Duke, Progress complete merger; Progress CEO out
RALEIGH, N.C. (AP) — Duke Energy Corp. and Progress Energy Inc. said Tuesday they had completed their merger now valued at about $32 billion to form the nation's largest electric company. But the normally routine event came with a twist.
Bill Johnson, who was tapped to lead the combined company as president and chief executive, has decided to leave by "mutual agreement," the companies said.
Duke CEO Jim Rogers, who was expected to be executive chairman, has instead been named CEO of the new company.
"This is day one and we're all one group of employees," Rogers said in an interview. "They see what I see which is a belief in the long-term proposition of this combination. We put together the largest utility in this country. We see tremendous opportunities. We have a deep bench of capable people that can deliver."
Whether it was Johnson or the company's board that had a last-minute change of heart is unclear. But as late as Monday, Duke staffers were describing Johnson as the pending CEO and scheduling post-merger interviews for him as the top manager.
The company declined to answer questions about the switch.
"We are not going to address any questions with regard to the board's deliberations. Bill resigned by mutual agreement with the board," Ann Maynard Gray, lead director of Charlotte-based Duke Energy's board of directors, said in an interview.
Rogers said he spoke early Tuesday with about 60 of the combined company's top executives to keep them on board with the new leadership. Some of those executives coming over from Progress Energy likely had developed links to Johnson and may have expected that relationship to help them advance in the new company.
"It is very strange. We were not expecting that, so I don't know what to say," Bernstein Research analyst Francois Broquin said. "No one had any answer on what were the circumstances behind the change."

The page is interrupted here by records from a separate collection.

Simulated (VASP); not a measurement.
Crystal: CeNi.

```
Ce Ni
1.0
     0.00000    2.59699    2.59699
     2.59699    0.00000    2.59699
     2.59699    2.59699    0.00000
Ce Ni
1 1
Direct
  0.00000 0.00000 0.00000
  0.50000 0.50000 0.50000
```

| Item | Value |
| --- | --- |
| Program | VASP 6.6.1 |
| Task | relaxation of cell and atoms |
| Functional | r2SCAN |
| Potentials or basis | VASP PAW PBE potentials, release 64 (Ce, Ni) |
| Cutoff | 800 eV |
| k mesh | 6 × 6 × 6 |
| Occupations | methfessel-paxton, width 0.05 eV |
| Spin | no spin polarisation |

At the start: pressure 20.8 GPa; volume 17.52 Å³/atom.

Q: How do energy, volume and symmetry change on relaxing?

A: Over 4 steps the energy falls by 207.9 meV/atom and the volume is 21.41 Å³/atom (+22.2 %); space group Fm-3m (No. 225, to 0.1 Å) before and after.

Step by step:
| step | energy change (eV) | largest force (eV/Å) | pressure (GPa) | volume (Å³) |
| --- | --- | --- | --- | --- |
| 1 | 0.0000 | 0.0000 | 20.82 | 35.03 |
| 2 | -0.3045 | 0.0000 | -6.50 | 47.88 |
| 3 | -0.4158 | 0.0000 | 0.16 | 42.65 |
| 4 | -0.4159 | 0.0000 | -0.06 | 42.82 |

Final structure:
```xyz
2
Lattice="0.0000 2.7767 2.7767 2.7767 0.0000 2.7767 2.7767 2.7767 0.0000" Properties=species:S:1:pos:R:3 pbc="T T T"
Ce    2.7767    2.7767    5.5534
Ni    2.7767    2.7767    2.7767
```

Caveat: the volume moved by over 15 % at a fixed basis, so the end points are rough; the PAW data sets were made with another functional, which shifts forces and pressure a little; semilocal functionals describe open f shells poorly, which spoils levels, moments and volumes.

Broquin said the company leaders indicated in discussions Tuesday that Johnson's departure was not related to material performance of Progress Energy, but offered no other details.
Johnson did not explain his reasons for leaving in an email to Progress.
Rogers has twice before been the CEO leading his company through a merger, first when PSI Energy became part of Ohio-based Cinergy in 1988 and again when Cinergy merged with Duke Energy in 2006.
Duke won federal approval for the merger announced in January 2011 on June 8. The North Carolina Utilities Commission voted in favor of the deal last week. South Carolina's Public Service Commission approved an agreement Monday.
The combined company will serve about more than 7 million customers in North Carolina, Kentucky, Ohio, Indiana, Florida and South Carolina. Duke Energy's more than $100 billion in assets include power plants in Central America and South America and a growing portfolio of wind and solar renewable energy projects in the U.S.
Experts said the new company will be able to borrow money more cheaply, and it will use fewer coal-burning power plants in favor of ones that use natural gas. It's also expected to keep power prices stable. Regulators saw the deal as the best possible in an environment of energy industry consolidation.
Rogers said on a conference call with analysts that his top focus would be realizing the promised savings from the merger, followed by coping with the costs of a shutdown at Progress Energy's Crystal River nuclear plant in Florida. Crystal River has been down for repairs since 2009 and isn't expected to operate again until 2014.
Among the benefits Rogers stressed was that adding Progress Energy's regulated markets in the Carolinas and Florida increases the new company's percentage of revenues from regulated electricity sales, a business in which profits are controlled by state regulators but largely assured. About 85 to 90 percent of the combined company's revenues will come from its regulated business, compared to about 75 percent for Duke Energy before the merger, a spokesman said.
Duke Energy said it continues to project 2012 earnings at between $4.20 and $4.35 per share after accounting for a reverse stock split giving shareholders one share in the expanded company for every three shares they now own.
The price for each share tripled after the reverse split and the combined company's stock closed Tuesday at $68.69 per share.